If you’re looking to make a splash with a brand new shower, then it’s always good to think ahead before you commit to a purchase. We asked soak.com’s interior stylist, Naomi Cheney for her top tips when buying a shower.
Check your water pressure
You’ll probably need a qualified plumber to test your system to establish the precise pressure of your home system. However, you can get an estimate number by simply using a measuring jug – 1-2 litres – and a timer. Just follow the simple steps below:
1. Place the measuring jug under the tap or shower you wish to measure and turn the water on full.
2. Start the timer
3. Time how long it takes for the water to fill the jug
Now enter the time and amount of water into this helpful calculator from our friends at waterpressureproblems.com. This will then produce a result which indicates whether your water pressure is low or normal/above average.

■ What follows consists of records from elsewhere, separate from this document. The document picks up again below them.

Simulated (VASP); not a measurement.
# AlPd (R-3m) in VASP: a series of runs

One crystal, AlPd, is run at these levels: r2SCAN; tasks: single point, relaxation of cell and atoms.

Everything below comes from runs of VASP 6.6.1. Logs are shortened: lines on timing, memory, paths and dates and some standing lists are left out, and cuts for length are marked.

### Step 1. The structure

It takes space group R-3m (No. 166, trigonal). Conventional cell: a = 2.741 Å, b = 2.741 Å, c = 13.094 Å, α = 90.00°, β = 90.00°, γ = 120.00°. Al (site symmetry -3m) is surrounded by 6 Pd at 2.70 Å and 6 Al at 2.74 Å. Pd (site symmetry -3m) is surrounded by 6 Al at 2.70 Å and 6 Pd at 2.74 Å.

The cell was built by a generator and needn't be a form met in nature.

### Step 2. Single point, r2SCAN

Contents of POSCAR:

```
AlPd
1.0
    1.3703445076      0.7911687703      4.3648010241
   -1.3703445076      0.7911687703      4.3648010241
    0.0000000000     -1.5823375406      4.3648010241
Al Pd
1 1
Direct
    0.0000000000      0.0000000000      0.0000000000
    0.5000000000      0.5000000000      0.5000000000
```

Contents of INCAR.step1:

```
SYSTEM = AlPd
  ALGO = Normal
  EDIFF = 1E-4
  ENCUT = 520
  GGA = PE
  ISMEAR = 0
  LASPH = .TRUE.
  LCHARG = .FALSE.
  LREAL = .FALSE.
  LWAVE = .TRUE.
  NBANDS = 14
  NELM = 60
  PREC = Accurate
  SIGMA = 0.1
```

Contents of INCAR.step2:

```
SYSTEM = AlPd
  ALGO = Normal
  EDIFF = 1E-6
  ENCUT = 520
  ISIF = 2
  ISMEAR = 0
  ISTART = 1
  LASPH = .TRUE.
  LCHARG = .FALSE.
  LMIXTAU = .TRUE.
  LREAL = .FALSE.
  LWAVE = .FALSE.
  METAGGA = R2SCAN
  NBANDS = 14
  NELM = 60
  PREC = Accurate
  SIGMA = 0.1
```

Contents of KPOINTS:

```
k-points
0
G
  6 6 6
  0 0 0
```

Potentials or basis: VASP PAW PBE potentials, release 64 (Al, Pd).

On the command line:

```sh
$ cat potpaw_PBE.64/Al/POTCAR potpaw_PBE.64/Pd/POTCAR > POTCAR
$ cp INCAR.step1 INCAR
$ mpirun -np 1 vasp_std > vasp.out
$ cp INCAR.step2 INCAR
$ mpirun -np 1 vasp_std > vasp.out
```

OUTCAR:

Establish what water system you have
The water pressure level is a crucial starting point when selecting a shower – now we need to know what water system you have installed at home. This is equally as significant as some water systems are incompatible with certain showers.
As a general rule, you’ll find one of these four systems installed in a UK home:
1. Cold water tank in the loft / gravity fed systems
This system tends to be more common in older properties. Traditionally, a tank will be found in the roof or loft as it relies on gravity to transport the water. This is normally sent to a hot water cylinder, often located in an airing cupboard, where the water is heated.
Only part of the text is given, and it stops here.